Except for Mariah Carey and the latest holiday releases from popular artists who’ll be forgotten this time next year, the Christmas song canon hasn’t changed much since I was in elementary school.
And there many of them I’m perfectly happy to never hear ever again. But a handful manage to get past my thoroughly jaded outer shell and instill in me at least a little bit of holiday spirit, at least until some guy in a Ram 1500 cuts me off and what cereal box did you get your drivers licence from you £π#@$%¥?!?
Paul McCartney - “Wonderful Christmastime”
This is good. Fight me.
Okay, fine, it's bad. Objectively bad. The Cute Beatleᵀᴹ probably write it while he was shaving one morning and has made enough money off it to buy another castle.
So why it is on this list? Because no other song takes me back to the house I lived in as a child, getting the artificial Christmas tree ready for the big day. (A “traditional” Christmas for me involves a fake tree. Maybe someday I'll get one painted pink.)

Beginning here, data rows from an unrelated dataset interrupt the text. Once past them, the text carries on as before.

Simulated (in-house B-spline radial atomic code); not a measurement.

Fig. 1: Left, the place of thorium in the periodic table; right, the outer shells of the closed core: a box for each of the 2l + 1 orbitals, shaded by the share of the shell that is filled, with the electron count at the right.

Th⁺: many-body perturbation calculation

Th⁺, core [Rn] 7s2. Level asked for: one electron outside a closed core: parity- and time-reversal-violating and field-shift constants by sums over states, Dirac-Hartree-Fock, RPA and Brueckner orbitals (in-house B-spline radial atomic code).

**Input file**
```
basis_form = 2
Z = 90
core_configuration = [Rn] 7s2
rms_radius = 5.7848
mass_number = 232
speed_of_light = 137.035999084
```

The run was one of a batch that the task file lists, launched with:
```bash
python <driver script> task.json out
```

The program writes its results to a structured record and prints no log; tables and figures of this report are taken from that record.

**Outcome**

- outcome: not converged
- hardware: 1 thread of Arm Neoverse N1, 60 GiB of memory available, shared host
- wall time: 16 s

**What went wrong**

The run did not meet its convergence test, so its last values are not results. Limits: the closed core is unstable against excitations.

Elton John - “Step Into Christmas”
Unlike many rock and pop legends’ Christmas tunes, which sound like they were written in a half hour over lunch (see above) this one sounds like some actual effort was involved in the writing process.
Elton John has been around so long we take him for granted, but it’s startling to look at his discography and marvel at the absolutely insane chart run he had for the first half of the seventies. No wonder the lasses can’t keep their hands off him. (Who wanted to tell them?)
Simani - “The Mummers’ Song”
You know that scene in Pee-Wee’s Big Adventure where Pee-Wee proves to Dottie he’s in Texas by yelling “the stars at night are big and bright” and everyone responds [clap clap clap] “deep in the heart of Texas?”
You can do the same thing in my home province by calling out, “things have gone modern, I ‘spose that’s the cause.”
Jim Reeves - “Old Christmas Card”
His wife hasn’t got the heart to tell him that instead of looking through “thousands of cards” to find the perfect one, she just grabbed the first card she saw at Dollarama.
That’s how I pick out Christmas cards, anyway.
José Feliciano - “The Cherry Tree Carol”
Feliciano holds a place in pop culture similar to Reeves and Brenda Lee - and, maybe in twenty or thirty years, Mariah Carey. He had several “regular” hit songs, but is now remembered almost exclusively for a Christmas song.
The thing is, “Feliz Navidad” - which I am quite tired of, unless it’s played over Sesame Street characters figure skating - isn’t even his best Christmas song. Not even close.
Andy Williams - “Happy Holidays”
Nelson Muntz was right. By the way, I was well into my forties when it finally hit me that the theme song for the “steamed hams” scene is based on this, and now I can’t unhear it.
Bonus: this exists.
It would have been better if they combined these specials into one and Mr. T went to Finland looking for Santa. Though now that I think about it, they might have had trouble getting him on the plane.
God, I miss the eighties so much.
“Christmas in the Harbour” - Gary O’Driscoll/The Punters
The Punters’ version has become better known, the original - which, sadly, doesn’t seem to be on YouTube - is better. As per usual.
Does this overly romanticize and sentimentalize life in outport Newfoundland? Yes. Does it work? Even as a Townie (worse: a Mount Pearlian) I say, absolutely yes.
Payolas - “Christmas is Coming”
This one, from a criminally underrated Canadian New Wave band (whose lineup included super-producer Bob Rock) isn’t even on Spotify last time I checked. That’s too bad, because we’ve all gone through Christmases after a breakup and/or going through financial or work troubles, and this captures that melancholy feeling perfectly.
Crash Test Dummies - “The First Noel”
When I first heard this I thought it was meant as a joke, coming from a band whose music has often expressed religious skepticism and whose lead singer sounds like Lurch. But if it’s a joke they play it perfectly straight, and it is magnificent.
“Weird” Al Yankovic - “Christmas At Ground Zero”
That Weird Al is still relevant forty years after “Eat It” proves that the world really isn’t all bad.
Dermot O'Reilly - “A Children’s Winter”
The third Newfoundland-adjacent song on this list is the saddest, in its own way. I still love Christmas, but I lament that I'll never recapture the way I felt about it before I grew up.
That's it for regular posting in 2023. I might write something later this month if anything really crazy happens (and it most certainly will) but it will be the new year before this newsletter is firing on all cylinders again.
I’m also not doing any year-end recaps until the year is actually over. I still remember when the Ceausescus were overthrown and shot on Christmas Day 1989 - the second-best Christmas ever, after 1983 when I got my ColecoVision - after most media outlets and writers had already released their year-in-review special issues.